WASHINGTON — The Department of Homeland Security is warning of a ''heightened threat environment'' following U.S. strikes on Iranian nuclear sites and the deputy FBI director says the bureau's ''assets are fully engaged" to prevent retaliatory violence, while local law enforcement agencies in major cities like New York say they're on high alert.
No credible threats to the homeland have surfaced publicly in the days since the stealth American attack. It's also unclear what bearing a potential ceasefire announced Monday by the U.S. between Israel and Iran might have on potential threats or how lasting such an arrangement might be.

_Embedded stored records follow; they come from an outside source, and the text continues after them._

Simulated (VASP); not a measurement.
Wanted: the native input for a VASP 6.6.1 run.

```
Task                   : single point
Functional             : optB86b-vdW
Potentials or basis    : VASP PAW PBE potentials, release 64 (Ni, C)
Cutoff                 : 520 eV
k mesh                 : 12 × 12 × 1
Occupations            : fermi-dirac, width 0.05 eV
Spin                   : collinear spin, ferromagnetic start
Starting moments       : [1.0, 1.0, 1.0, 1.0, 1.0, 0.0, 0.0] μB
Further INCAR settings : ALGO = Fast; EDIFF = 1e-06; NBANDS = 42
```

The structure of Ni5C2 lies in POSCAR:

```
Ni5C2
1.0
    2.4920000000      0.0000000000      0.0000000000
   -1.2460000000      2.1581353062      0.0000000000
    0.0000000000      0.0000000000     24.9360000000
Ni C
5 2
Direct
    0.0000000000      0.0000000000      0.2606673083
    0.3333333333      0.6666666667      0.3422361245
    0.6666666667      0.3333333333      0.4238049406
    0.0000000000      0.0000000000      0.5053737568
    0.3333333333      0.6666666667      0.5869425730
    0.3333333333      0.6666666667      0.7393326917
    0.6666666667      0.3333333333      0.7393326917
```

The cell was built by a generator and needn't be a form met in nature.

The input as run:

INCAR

But the potential for reprisal is no idle concern given the steps Iran is accused of having taken in recent years to target political figures on U.S. soil. Iranian-backed hackers have also launched cyberattacks against U.S. targets in recent years.
The U.S. has alleged that Iran's most common tactic over the past decade, rather than planning mass violence, has been murder-for-hire plots in which government officials recruit operatives — including reputed Russian mobsters and other non-Iranians — to kill public officials and dissidents. The plots, which Tehran has repeatedly denied engineering, have been consistently stymied and exposed by the FBI and Justice Department.
''You run into this problem that it's not like there's this one sleeper cell that's connected directly to command central in Iran. There's a lot of cut-outs and middlemen,'' said Ilan Berman, a senior vice president of the Washington-based American Foreign Policy Council. ''The competence erodes three layers down.''
Whether Iran intends to resort to that familiar method or has the capacity or ambition to successfully carry off a large-scale attack is unclear, but the government may feel a need to demonstrate to its people that it has not surrendered, said Jon Alterman, a Middle East expert at the Center for Strategic and International Studies.
''The capability to execute successfully is different from the capability to try," he said. ''Showing you're not afraid to do this may be 90% part of the goal.''
Hours after the attack on Saturday evening U.S. time, FBI and DHS officials convened a call with local law enforcement to update them on the threat landscape, said Michael Masters, who participated in it as founding director of Secure Community Network, a Jewish security organization that tracks Iranian threats.